I have sat in meetings where we have been told to teach however we want, but just make sure that we are teaching to an identified objective that everyone else on the team is teaching to at that same exact day at that same exact time.  Remember to use the same book that your teammates are using to teach said objective (make sure you stop and say the same things your team mates say while reading it).  And while you are reading it, make sure that you are using the same strategies to 'engage' students in the objective.  And every student is to be working on the same task in your room that students are working on in the other classrooms because they are all going to be taking the same assessment.  How is a teacher supposed to apply their style in a situation like that?  How are they supposed to personalize learning when there is hardly any wiggle room to differentiate?

And the reason why all of this is done?  Because of accountability.  We have to assess kids (collect data) to determine whether or not they have mastered said objective.  Because said objective is on a future high stakes test.  And in between teachers are to administer assessments that will predict how well the students will do on particular questions on particular high stakes tests.  I often wonder how we can find time to even teach when assessment takes up the majority of instructional time.  How are enthusiastic teachers supposed to keep that enthusiasm alive when every thing that they believe about education is not what they are allowed to practice?

Twitter (and the chats that occur there) is a great place for professionals to share ideas, keep their spark ignited, and inspire each other.  I have learned a lot from other professionals on Twitter and am a better educator for it, but there is a harsh reality for thousands of educators that does not mesh with the optimistic exchange of ideas on Twitter.  Their school funding is limited.  Their access is denied.  They are told what, when, and how to teach.  Maintaining a positive can-do attitude online can quickly become frustrating when you realize that you can not are not allowed to 'be the change'.  We need to support each other better by recognizing that not everyone teaches in an edutopia.  

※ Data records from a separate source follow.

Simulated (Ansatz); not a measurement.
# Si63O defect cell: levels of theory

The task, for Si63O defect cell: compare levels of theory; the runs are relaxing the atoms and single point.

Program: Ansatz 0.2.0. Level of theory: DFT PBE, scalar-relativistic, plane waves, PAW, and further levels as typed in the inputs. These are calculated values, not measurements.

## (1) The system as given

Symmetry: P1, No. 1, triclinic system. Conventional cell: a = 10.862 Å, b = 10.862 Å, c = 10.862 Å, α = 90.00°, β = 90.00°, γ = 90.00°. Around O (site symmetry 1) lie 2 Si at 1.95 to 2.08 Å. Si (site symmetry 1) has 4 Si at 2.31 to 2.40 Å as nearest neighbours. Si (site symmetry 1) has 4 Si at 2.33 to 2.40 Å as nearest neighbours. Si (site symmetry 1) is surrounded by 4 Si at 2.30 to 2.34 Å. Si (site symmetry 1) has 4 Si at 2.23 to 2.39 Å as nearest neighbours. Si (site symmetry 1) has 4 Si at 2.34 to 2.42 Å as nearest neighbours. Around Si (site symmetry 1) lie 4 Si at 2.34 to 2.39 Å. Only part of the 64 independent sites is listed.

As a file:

Yes, we can exchange ideas on Twitter and receive the positive reinforcement that is absent in our schools.  Yes, we can silently shut our classroom doors and cross our fingers that an administrator doesn't come in when you happen to be off script.  Is that enough?  To just chat?  To share our ideals of what classrooms should look like, sound like, feel like but never actually make those ideals a realization?  How do we, as professionals, stop engaging in practices that we don't believe in just because we are told to do so?  Because we are afraid that we will be fired for doing so?  How do we support each other to do that?  I don't know the path.  But believe it begins with chatting and ends in action.  We just have to be brave enough to take those risks.